16nm Finfet ARM SoCs On The Market This Year.

ARM says there is a possibility that ARM-based SoCs made on TSMC’s 16nm finfet process will be out on the market later this year. Asked when he thought the first 16nm finfet ARM implementations will hit the market, Pete Hutton, evp and president of ARM’s product group, tells me: “We’re squinting at this year.” This is significant because of the delay to Intel’s 14nm process which is not expected to produce processors for the market until Q3. It may also have some bearing on Altera’s rumoured considerations on whether to move back to TSMC after flirting with a move to Intel for 14nm foundry.

TSMC has been saying, recently, that it has practically closed the gap in process technology with Intel. These statements met with initial scepticism but it now, it seems, there could be some truth in them.

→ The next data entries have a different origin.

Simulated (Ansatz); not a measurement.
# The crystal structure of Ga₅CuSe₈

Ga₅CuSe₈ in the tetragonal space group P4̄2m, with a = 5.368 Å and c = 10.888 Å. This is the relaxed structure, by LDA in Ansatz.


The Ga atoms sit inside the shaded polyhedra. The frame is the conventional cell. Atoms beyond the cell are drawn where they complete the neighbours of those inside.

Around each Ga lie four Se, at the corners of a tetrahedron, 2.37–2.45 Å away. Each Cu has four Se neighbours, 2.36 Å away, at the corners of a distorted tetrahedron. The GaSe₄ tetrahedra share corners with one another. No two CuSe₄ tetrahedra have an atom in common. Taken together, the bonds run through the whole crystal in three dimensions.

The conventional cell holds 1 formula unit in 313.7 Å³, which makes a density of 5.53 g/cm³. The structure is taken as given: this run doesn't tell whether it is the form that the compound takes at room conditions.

If so, it bodes ill for Intel’s server business which needs a competitive edge just when server revenues are trickling into ARM for the first time.

“Our first partners are starting to get their first results,” says Hutton

Hutton sees the server market as a 50 million unit a year opportunity and ARM aspires to a 5-10% market share by 2017.

This year it sees itself gaining a ‘single digit percentage’ market share.

Asked if the collapse of Calxeda has had any effect on ARM’s momentum in servers, Hutton replied: “It’s unfortunate for them. We’ve hired a few of their guys. They tried to go with 32-bit but the market really wants 64-bit and those guys are getting traction.”

A major plus for ARM’s move into servers is the launch of AMD’s ARM-based server offerings. “Their experience in this space is a real advantage,” said Hutton.

However, the biggest advantage ARM has in the server space is the opportunity it gives customers to customise their ARM-based server SoCs.

Intel just provides a ready-made chip and peripherals and the customer can take it or leave it – but if an ARM core is used a customer can tailor the SoC precisely to his requirement.

With the big datacentre operators – Microsoft, Amazon, Facebook, Google et al – increasingly drawing up their own server specs which they then bung over to the Taiwan OEMs for implementation, the customisation opportunity is becoming more valuable.

Asked what he thought of the characterisation that the heavy-lifting in servers needs to be done by Intel processors while lighter tasks can be left to ARM processors, Hutton replied:

“I’d say that’s an Intel characterisation. ARM-based solutions can use multiple high performance cores for heavy-lifting.”

Indeed, ARM partner Applied Micro has a server chip which uses eight 64-bit ARM cores each running at 3GHz.